Thursday, July 22, 2010

Thankful Thursday

Or rather...

Not So Thankful Thursday

That's it. I'll admit it. I'm just not feeling very thankful this week. I know, I know, there are many that are much worse off than me. Children are starving. People are dying. And I'm a selfish bad person. Yes, I got the memo.

But that doesn't make me any more thankful.

I mean should I be celebrating and thankful that we dropped a major chunk of change taking a rather ungrateful pompous pair of newlyweds out for dinner? Or maybe I should thank jeebus that I left dinner feeling even worse about myself than I did earlier in the night. I needed a real kick in pants. Thank you wifezilla.

Oh, or maybe I should be thankful for the sleazy disgusting all-expense paid company bachelor party my boyfriend went on lately. Yes, use your imagination, it happened.

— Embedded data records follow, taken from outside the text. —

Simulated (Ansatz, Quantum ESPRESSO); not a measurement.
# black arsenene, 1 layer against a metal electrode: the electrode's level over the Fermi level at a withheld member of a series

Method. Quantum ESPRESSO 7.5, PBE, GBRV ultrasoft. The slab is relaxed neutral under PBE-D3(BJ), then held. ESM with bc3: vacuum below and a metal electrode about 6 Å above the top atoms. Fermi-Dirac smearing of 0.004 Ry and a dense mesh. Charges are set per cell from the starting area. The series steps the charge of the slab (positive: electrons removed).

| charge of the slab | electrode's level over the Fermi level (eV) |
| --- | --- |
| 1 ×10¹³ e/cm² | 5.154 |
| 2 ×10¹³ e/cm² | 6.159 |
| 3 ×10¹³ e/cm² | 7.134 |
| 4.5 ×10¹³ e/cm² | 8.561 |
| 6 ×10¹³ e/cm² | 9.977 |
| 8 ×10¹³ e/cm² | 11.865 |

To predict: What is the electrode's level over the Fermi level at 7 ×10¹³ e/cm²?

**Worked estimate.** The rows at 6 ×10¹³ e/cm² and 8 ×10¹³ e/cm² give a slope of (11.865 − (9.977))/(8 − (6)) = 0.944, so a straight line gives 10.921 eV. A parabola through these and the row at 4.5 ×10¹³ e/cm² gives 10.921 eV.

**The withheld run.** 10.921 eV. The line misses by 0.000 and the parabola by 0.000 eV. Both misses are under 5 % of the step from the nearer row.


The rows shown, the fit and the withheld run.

Gosh, maybe I should be thankful that for over a year now I have been pain and unable to walk normal because of my broke a$$ ankle and foot. Because that is sweet. Super sweet!

I know, I know. I am little more than an ungrateful beotch today. Maybe there's a streak of PMS running through this, maybe I woke up on the wrong side of the bed, maybe things just aren't always sunny in my world. But whatever it may be, I'm going to let it go. I'm hoping that once I send this off the abyss of the interweb it will be like purging my demons. An exorcism of my bad attitude if possible.


1 comment:

Belle said...

Sometimes you just have to bitch, get it out in the open and kick it around in order to feel better.